Behind the act was a brutal killer who had strangled Joanne and callously dumped her body in bin bags. Now, he has been released and has a second chance to make something of his life. However, this is a chance that Joanne will never get thanks to Dyson's crime.

After 17 years locked up Dyson, now aged 47, has his freedom. Joanne's family can only look on and wonder what life she could have had if she was not taken away, Hull Live reports.

This week, the Parole Board confirmed that Dyson had been released. The killer had spent the last couple of years in an open jail and Joanne's family feared that the worst was about to happen.

Their world was torn apart on Valentine's Day in 2005. The couple were engaged and had planned to marry in the October of the following year.

Joanne Nelson (Humberside Police/PA)

Indeed, Dyson painted an idyllic picture saying they exchanged Valentine’s cards – a large Winnie the Pooh one for her and one with a cartoon girl on the front for him. He then claimed he gave 22-year-old Joanne a kiss and a cuddle, told her he would see her later and went downstairs, leaving her to have an extra hour or so in bed before she had to go to work herself.

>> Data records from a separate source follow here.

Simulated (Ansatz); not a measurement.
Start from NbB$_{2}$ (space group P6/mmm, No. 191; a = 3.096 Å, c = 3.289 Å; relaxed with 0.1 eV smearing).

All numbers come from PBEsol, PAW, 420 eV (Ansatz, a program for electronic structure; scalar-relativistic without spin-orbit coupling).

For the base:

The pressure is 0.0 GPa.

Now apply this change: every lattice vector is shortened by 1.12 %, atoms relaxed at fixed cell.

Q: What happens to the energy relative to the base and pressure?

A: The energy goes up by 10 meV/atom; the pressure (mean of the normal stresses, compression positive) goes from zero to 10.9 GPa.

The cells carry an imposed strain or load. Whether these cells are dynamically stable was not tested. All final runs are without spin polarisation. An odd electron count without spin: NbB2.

Before he went, he left a gift bag in the front room with a surprise in it for Joanne. It was a ring she had wanted that he had convinced her was too expensive because they were saving for the wedding.

When he got home, he even rang Joanne’s parents, Charlie and Jean, to ask if she was there. Mr and Mrs Nelson rushed to the house to help look for her and Dyson pretended to be as concerned as they were. He hugged Mrs Nelson and cried with her as he promised he had not harmed her beloved eldest daughter.

Joanne Nelson's parents Jean and Charlie Nelson (Hull Live)

In the days following Joanne’s disappearance, Dyson played the part of the distraught fiancé even making tearful television appeals. But suspicion soon fell on Dyson and he was arrested less than a week after her disappearance.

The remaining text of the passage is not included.